There’s a newly discovered addition to the Solar System ― and it’s behaving rather strangely.
The Solar System is, in a sense, very flat. Nearly everything is moving around the sun along a similar plane and in the same direction. But this new trans-Neptunian object, which measures less than 125 miles in diameter, is different.
According to New Scientist, the unknown is tilted 110 degrees from the rest of the Solar System and moving upward, away from everything else. It’s moving in the opposite direction of everything else, too, like a car on the wrong side of the road.
And it may not be alone.
There appears to be a cluster of objects traveling together along this rebellious path. As a result, scientists have named the new object Niku, which means “rebellious” in Chinese.
Niku was found by Pan-STARRS in Hawaii, a system of telescopes and cameras created to detect near-Earth objects. While it’s not the only object in the Solar System with a retrograde orbit ― there are a handful of others, although NASA says most are comets ― Niku is puzzling scientists, who admit they don’t yet know what’s causing its unusual orbit.
“An unknown mechanism is required to explain the observed clustering,” a research team from the Harvard–Smithsonian Center for Astrophysics wrote in findings published on arXiv.

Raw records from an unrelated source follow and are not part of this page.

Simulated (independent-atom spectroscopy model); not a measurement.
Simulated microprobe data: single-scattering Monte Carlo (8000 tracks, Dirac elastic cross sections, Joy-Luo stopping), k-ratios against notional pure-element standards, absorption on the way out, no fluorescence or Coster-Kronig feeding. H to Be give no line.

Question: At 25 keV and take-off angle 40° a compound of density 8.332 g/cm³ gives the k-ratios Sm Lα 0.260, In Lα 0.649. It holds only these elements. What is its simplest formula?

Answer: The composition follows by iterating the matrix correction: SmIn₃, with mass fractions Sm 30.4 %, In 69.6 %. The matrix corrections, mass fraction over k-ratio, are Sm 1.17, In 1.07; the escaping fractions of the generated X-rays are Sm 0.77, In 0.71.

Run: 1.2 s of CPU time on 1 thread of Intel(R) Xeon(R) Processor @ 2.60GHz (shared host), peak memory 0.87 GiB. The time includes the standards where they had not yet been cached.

Popular Mechanics reports that Niku, which is 160,000 times fainter than Neptune, has been spotted 22 times. Various theories, ranging from a hidden planet to an unseen star, are all “problematic” when trying to explain its unusual behavior.
“It suggests that there’s more going on in the outer Solar System than we’re fully aware of,” astrophysicist Matthew Holman, part of the team that discovered Niku, told New Scientist.